Corporations. Shareholders.
When is a distribution improper?
A distribution is improper if: 1. After if it is paid, the corporation would not be able to pay its debts as they came due; or 2. Its net assets would be less than total liabilities plus amounts needed to satisfy any preferential rights on dissolution if dissolved today.
Who votes?
A record shareholder as of record date has the right to vote.
What is cumulative voting?
A shareholder can cumulate their number of shares times the number of directors to be elected and cast all of those cumulated votes to one candidate.
What is the general rule that you should always state regarding shareholders?
A shareholder is not liable for the debts of a corporation. Unless, they knowingly receive "watered stock" or the court pierces the corporate veil.
What is a shareholder derivative suit?
A shareholder is suing to enforce a cause of action that belongs to the corporation.
What must the shareholder do to receive other documents? Such as accounting records, executive committee minutes, etc.?
A shareholder must make a special showing.
What are the consequences of a successful derivative suit?
Generally, the recovery of a derivative suit goes to the corporation. The shareholder who brought the suit gets her attorney's fees and costs.
Can shareholders take action without a meeting?
Yes, but only by unanimous written consent.
Can a shareholder sell their stock for less than par value?
Yes, par value only applies to the corporation's sale of its stock.
Are voting agreements specifically enforceable?
Yes.
Can shareholders enter into voting agreements?
Yes.
What are the two theories of Piercing the Corporate Veil?
1. Alter Ego Theory: co-mingling of funds. 2. Undercapitalization
When do Shareholders vote?
1. Annual meeting; or 2. Special meeting
Who can call a Special Meeting of the shareholders?
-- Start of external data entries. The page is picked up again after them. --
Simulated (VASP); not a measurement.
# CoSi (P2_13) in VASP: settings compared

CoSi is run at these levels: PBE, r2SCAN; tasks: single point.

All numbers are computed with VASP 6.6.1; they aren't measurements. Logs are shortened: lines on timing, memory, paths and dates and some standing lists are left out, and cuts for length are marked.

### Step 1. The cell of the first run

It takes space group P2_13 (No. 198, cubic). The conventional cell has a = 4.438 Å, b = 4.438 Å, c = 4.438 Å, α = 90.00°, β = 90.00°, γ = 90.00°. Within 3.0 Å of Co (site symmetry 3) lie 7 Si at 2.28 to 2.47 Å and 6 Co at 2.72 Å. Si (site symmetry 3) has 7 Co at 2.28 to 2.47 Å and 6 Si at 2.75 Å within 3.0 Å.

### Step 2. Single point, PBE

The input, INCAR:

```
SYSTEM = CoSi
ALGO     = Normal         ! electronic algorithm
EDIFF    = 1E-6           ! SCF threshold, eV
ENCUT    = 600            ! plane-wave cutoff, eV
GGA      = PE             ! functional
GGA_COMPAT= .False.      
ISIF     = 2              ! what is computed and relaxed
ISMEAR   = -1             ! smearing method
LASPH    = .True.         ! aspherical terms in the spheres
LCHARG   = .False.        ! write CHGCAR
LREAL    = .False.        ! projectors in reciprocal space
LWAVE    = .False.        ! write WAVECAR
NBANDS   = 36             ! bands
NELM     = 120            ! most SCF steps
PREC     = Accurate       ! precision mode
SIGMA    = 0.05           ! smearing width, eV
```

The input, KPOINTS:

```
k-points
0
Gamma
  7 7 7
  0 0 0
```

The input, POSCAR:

1. Board of Directors 2. Persons designated in the charter as having that power 3. The holders of 10% of the voting stock can call a special meeting
What are the exceptions to the general rule that record owner on record date votes?
1. Death of shareholder - executor can vote the shares; 2. Proxy
Even if a restriction is reasonable and valid, it cannot be invoked against the transferee unless what?
1. It is conspicuously noted on the certificate; or 2. the transferee had actual knowledge of the restriction
What are the requirements for bringing a shareholder derivative suit?
1. Shareholder must have owne the shares at the time the claim arose or received the shares by operation of law from one who did. known as the Contemporaneous Ownership Rule. 2. Adequate Representation, must adequately represent the interests of the corporation. 3. Written demand on directors to bring the suit first, but this is excused if the suit is futile.
What is a Special Showing?
1. The demand must be made in Good Faith and for a Proper Purpose i.e. regarding the shareholder's ownership interest 2. Demand must describe with particularity, the records sought 3. The records demanded must be connected with the shareholder's proper purpose
What is a proxy?
1. Writing; 2. signed by the record shareholder; 3. directed to secretary of corporation; 4. authorizing another to vote the shares
What are the requirements for a voting trust?
1. Written agreement controlling how the shares will be voted; 2. Copy to corporation 3. Transfer legal title of shares to voting trustee; and 4. original shareholders receive trust certificates and retain all shareholders' rights except for voting.
How long is a proxy valid?
11 months
What are the consequences of the failure to give proper notice to all shareholders?
All actions taken are void unless those not receiving notice waive the defect.
Who is liable for an improper distribution?
All directors assenting to an improper distribution are personally liable to the extent that it exceeds what properly could have been paid. However, they will be protected if they reasonably relied on the financial statements compiled by their officers or accountants.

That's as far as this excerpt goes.